August 20, 2007

Unveiling The Mystery of Google

Dan McCue  /  Charleston Regional Business Journal

Four months after announcing its intention to build a data center here, and four months before the facility is officially scheduled to open, Google Inc. continues to fire the imagination of many Lowcountry residents.

Economic developers and members of the Charleston Digital Corridor describe the Internet search-engine giant's local plans as a validation of the region's efforts to create an innovation-based cluster here. Scores of hopefuls have applied for the first few positions that have been advertised by the company. The company anticipates hiring approximately 200. And Google, along with its subsidiary YouTube, even managed to bring the eight Democrats running for president to Charleston for a debate sanctioned by the Democratic National Committee and broadcast by CNN.

But if you ask most of those with Google on their minds what they expect to transpire behind closed doors at the Mt. Holly Commerce Park once the data center is up and running at the end of the year, the responses turn vague and speculative. And Google, for one, isn't inclined to lift the veil shielding the mystery from view. "Because of the competitive nature of our business, we do not disclose the specifics of what is stored in any of our data centers," said Andrew Johnson, Google's East Coast regional manager for hardware operations. "What I can tell you is that the Mt. Holly facility will be an integral part of Google's network and help us continue to provide great service to our customers." he added.

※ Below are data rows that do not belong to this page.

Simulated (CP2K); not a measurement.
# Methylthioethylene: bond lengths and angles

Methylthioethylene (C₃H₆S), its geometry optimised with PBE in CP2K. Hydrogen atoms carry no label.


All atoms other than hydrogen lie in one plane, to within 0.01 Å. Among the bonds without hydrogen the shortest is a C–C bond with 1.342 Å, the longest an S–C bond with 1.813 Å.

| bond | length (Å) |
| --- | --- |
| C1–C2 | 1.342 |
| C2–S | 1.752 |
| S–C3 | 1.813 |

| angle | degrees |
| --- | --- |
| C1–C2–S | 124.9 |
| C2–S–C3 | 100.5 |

Inside scoop across Internet
Ironically, for all the company's much-discussed penchant for secrecy, some of the best and most in-depth descriptions of Google's data centers and how they function are readily available on the Internet if one is lucky enough to stumble upon a clue here and there. One of the best descriptions of all was offered in 2003 by Google fellow Jeff Dean at a University of Washington symposium that was recorded for broadcast by the university's television station and saved on www.researchchannel.org.

Dean joined Google in mid-1999, just a year after the company was founded by Larry Page and Sergey Brin. As a member of the company's Systems Infrastructure Group, his day-to-day work revolved around large-scale distribution systems, performance monitoring, microprocessor architecture and information retrieval. In both his presentation and in a paper he wrote around the same period with fellow Googlers Luiz Andre Barroso and Urs Holzle, titled "Web Search for a Planet: The Google Cluster Architecture," Dean made it plain that Google's business model is based almost entirely on scale.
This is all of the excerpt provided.